Is Obama really doing everything in his power to fight the spill?
By JOHN FUND
In his nationwide address last night on the Gulf crisis, President Obama declared: "We will fight this spill with everything we've got for as long it takes." But at least one congressman isn't convinced, complaining that Mr. Obama won't pursue promising solutions if it means bucking his union allies.
Hawaii GOP Rep. Charles Djou, who won his seat in a special election last month, says he's "disappointed" that Mr. Obama has failed to waive the Jones Act, an antiquated 1920 law mandating that goods shipped between U.S. ports be handled by U.S.-built and -owned ships manned by U.S. crews. Unions fiercely support the law as a means of preserving U.S. jobs. In this case, though, the law might be hindering the recovery of hundreds of thousands of Gulf Coast jobs.
Mr. Obama could issue a full waiver of the Jones Act, but failed even to mention the law in his speech last night. In the wake of Hurricane Katrina in 2005, the Bush administration didn't hesitate to waive the law completely in an emergency. Congressman Djou says a waiver is essential in spurring the Gulf Coast cleanup. The Houston Chronicle reports that several countries offered to send sophisticated equipment immediately after the spill but were turned down. The Dutch government offered ships fitted with oil-skimming booms three days after the leak began. Geert Visser, the consul general for the Netherlands in Houston, said the answer from the Obama administration was "Thanks, but no thanks."

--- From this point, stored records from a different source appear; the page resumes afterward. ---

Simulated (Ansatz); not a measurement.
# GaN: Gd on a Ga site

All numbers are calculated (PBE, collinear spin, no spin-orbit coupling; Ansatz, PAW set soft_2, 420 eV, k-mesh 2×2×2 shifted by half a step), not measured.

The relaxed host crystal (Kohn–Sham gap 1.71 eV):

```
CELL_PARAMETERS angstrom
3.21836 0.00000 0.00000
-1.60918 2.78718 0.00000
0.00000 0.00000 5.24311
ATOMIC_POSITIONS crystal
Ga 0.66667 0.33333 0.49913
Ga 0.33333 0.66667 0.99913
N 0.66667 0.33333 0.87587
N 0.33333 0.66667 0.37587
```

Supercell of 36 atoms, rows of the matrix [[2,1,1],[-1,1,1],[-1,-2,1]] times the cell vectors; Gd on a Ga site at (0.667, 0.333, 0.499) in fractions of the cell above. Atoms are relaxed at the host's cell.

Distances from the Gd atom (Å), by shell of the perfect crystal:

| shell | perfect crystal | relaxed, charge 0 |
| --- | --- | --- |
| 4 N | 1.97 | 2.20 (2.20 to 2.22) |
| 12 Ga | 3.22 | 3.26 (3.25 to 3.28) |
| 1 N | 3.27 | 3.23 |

Later, the administration relented, allowing U.S. ships to be outfitted with Dutch skimming booms that can remove 20,000 tons of oil and sludge a day. "At that rate, how much more oil could have been removed from the Gulf during the past month?" asks the Chronicle. The paper notes that some offers of help from other countries still haven't been accepted.
The Jones Act may also have played a role in delaying the construction of sand barriers to protect the fragile Louisiana coast. Mr. Visser, the Dutch consul, says American dredging companies, which lack the dike-building expertise of the Dutch, rebuffed Dutch offers of help, which might have meant running afoul of the Jones Act.
For the longer term, Mr. Djou is about to introduce a bill to exempt his home state of Hawaii from the law. Hawaii is hit hardest by the law because most goods arrive by sea. Despite the political power of unions locally, Mr. Djou is pressing forward. He told Malia Zimmerman of the Hawaii Reporter this week: "If it comes down to fighting for special interest or the people's interest, I will fight for the people's interest." Too bad President Obama won't see things the same way and waive the Jones Act in the current emergency.